Bishkek buildings
Lenin Points the Way
It’s about a 10- to 15-minute walk from my rented flat to the university. I head down a half block of Logvinenko and take a right on four-lane Chui Avenue, one of the city’s main arteries. Thick traffic always: taxis, cars, busses, the minivan public transport called marshrutkas. I pass the massive, ornately fenced, white Government House, and just before I come to Ala-Too Square, I step onto the zebra to cross the road; the cars come to an astonishingly consistent and respectful stop when pedestrians are in the zebras.
Across Chui I am in city parks. The traffic sounds muffle. I hit my stride on uncrowded, tree-lined walkways. I walk past the Kyrgyz Dramatic Theater and turn onto Abdymomunov Street where drivers like to come and do spinouts on the ice in the winter.
And then I pass one of a handful of Lenin statues in the city. It’s behind the State Historical Museum, which sits in the city’s main square, Ala-Too. This one is what a statue should be: formidable, commanding, oversized and a wee bit scary. (Another I saw features Lenin’s disembodied head floating about 10 feet up off the ground against a stone slab.) Unlike many former Soviet countries, Kyrgyzstan did not destroy its statuary when Communist rule ended, but they did banish this Lenin statue from center stage in the main square to this more obscure location behind the museum. Lenin the revolutionary, Lenin the tour guide. In this statue he stands with a joyless expression, his coat swirling at his knees, his telltale balding head and goatee. One arm outstretches before him. And if I follow the line of his fingertips, Lenin gestures with an open palm toward the university. The American University of Central Asia, according to a sign affixed beside the front entrance, was the Headquarters of the Supreme Soviet of the Kyrgyz Soviet Socialist Republic until 1984.

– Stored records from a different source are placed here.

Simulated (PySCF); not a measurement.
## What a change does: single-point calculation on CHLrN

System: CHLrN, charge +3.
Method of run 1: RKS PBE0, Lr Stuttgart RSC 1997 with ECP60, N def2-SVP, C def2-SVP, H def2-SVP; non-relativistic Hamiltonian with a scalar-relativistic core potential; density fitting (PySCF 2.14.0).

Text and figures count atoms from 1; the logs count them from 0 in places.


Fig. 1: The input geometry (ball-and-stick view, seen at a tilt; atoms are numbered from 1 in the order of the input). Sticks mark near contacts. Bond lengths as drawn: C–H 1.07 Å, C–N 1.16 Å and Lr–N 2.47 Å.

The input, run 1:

When people ask why I don’t write fiction, I will tell them this little story. And then I will ask: Why would I spend time making things up when real life pulsates with such delicious absurdities?
The Circus Building
Rising like a spaceship from the right angles of the city landscape, I chanced upon the Circus Building today. There were echoes of the Deco District on South Beach with its palette and porthole windows. There were hints of Vegas, of a movie set, of The Jetsons. I blustered my way past the guard in the lobby sitting at a card table in a giant fur hat. Through a swinging lobby door into the interior I wandered unhindered for about an hour, snapping photos and taking in the sweeping vistas of Bishkek.
The Circus building is circa 1976 and designed by a quartet whose first names I have yet to ascertain: L. Segal, V. Shardrin, A. Nezhurin and D. Leontovich. There are similar Circus buildings in other former Soviet countries, most circular, grand and crumbling. Circus entertainment was a highlight of Soviet entertainment and the Bishkek Circus building is still in operation. During my stroll and photo shoot, I tiptoed into the hall to see a handful of performers in tights and spangles. Center stage was a big plastic swimming pool with a stage set inside it like an island. Aerial wires crisscrossed overhead.
–photo courtesy of Architectuul.com
Men at Work
The ceremony of the military is an international ballet. The costumes, the orchestrated and precise moves, the focus, the dedication to form. These two are in front of the historical museum in the city’s main square, Ala-Too. At the top of every hour a trio of soldiers struts in precise choreography to perform The Changing of the Guard. They are boys in long coats, white gloves and black tall boots. They carry big guns and wear fuzzy hats. One soldier calls out the moves as these two descend the stairs and a new pair ascends.
If you click on this live webcam trained onto Ala-Too, you are afforded an aerial view of part of the square; the soldiers are in a small enclosure at the base of the large flagpole bearing the red-and-yellow Kyrgyz national flag. The soldiers also have a cameo in Bommalatam, a music video showcasing a jinky set of moves by dancing duo Srikanth and Sneha as they gyrate in front of a buffet of Bishkek monuments. The clip is from Bose, a 1984 Tamil Indian action film.